Major Risk Drivers Analysis
Globalization involves the opening up of new opportunities and in this case, it is likely to cause new inequalities across the world economies. The economies that have been lagging behind will not have an opportunity to establish themselves because the developed economies are certain to dominate the world market, thus is carries a risk of inhibiting young economies from growth as the economic giants will dominate the global market hence deteriorating the young economies. An example of globalization that carries a risk are the capital investments in the developing countries.
The term complexity is used to explain something that is characterized by having many parts or operations in intricate arrangement. This situation exposes the organization into the problem of risk management because of the mixed reactions that arise from various operations simultaneously. Due to the complexity in an organization, it is difficult for the organization to predict the risks that are prone in complex operations.

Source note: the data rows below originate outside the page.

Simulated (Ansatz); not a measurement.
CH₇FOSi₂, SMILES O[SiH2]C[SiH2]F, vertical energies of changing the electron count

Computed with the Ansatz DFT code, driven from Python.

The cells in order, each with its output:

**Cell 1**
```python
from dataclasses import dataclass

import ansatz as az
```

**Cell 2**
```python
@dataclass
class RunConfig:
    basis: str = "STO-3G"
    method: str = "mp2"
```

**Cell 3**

The business definition of turbulence is the unpredictable and swift changes in the organization’s external and internal environment which is certain to affect the organisation’s profitability or performance. These changes at times get organisations unaware which can affect an organization’s performance negatively. An example of such a change include changes in the supply of raw materials.
Dynamism implies to the change of doing things from an old way to a new one. Dynamism normally exposes organization to risk, because they are likely to stop doing things in the former way in which they were used to and rather take up a new way of doing things. On taking the new way, they normally encounter with new challenges because they were never used to be doing things in such a way. An example of dynamism is the adaptation of a new technology in the system, which might either work or not. The new technology may also fail from the perspective that the staff may be incapable to adapt the new technology.
Acceleration as pertains to business definition means the rapid growth in a given operation, where operations include production and capital accumulation among other operations of an organization with respect to the uniqueness of each organization. The rapid growth in an operation normally carries a risk if it is not matched well to the purported goals of the organization. For example, the rapid growth of production without considering the demand might lead to a surplus produce that is likely to affect the price of the product and also the production pattern where there is no enough space to store the surplus products for continual production. The products can also expire if they are perishable goods, therefore, acceleration has an inherent risk.
Continuous obsolescence and reinvention
Obsolescence implies to a state in which something that has been of use becomes of less importance. This situation arises when a more superior item comes into the market, which renders the other product useless even if in good condition. Organisations should be competitive enough through invention so as to remain relevant in the market and the invention should be made relevant to the needs of society rather than useless inventions. There is a risk if an organization does not keep reinventing as it will be compelled to close due to irrelevance in the market.
Connectivity in business terms means the link of one organisation with another organization which is related to its operations. Connectivity is an important factor in making the organization competitive enough for it to be relevant in society because its likely to get the relevant updates concerning its operations from specialized organizations. An organization stands a chance for being irrelevant if it happens that its poorly connected thus difficult for it to get relevant information concerning the solving of some problems which are likely to cause crisis.
Convergence implies the tendency of an organization approaching a definite state overtime, which is likely to result into specialization. This tendency exposes an organization to a risk of it becoming irrelevant if the societal requirements changes or if a product arises which is superior over its product. Therefore, organizations should diversify overtime so as to have a wide scope of options in case one of its products becomes irrelevant.
Consolidation implies the merger of two or more commercial entities. The reason for consolidating in most cases is for protection and also the increasing of efficiency. Consolidation of firms carries a risk of transferring one firm’s problem to the other. The possible problems that are likely to be transferable include the managerial problems and also financial problems as they are operated as one after consolidating.
Rationalization implies the reorganization of a company so as to increase its efficiency, where reorganization make take a form of expanding or reducing the size of the firm, change of the organization’s policies or the alteration of a strategy pertaining to a given product. An organization normally takes a risk because most of these re-organizations might have a negative impact on the organization’s performance.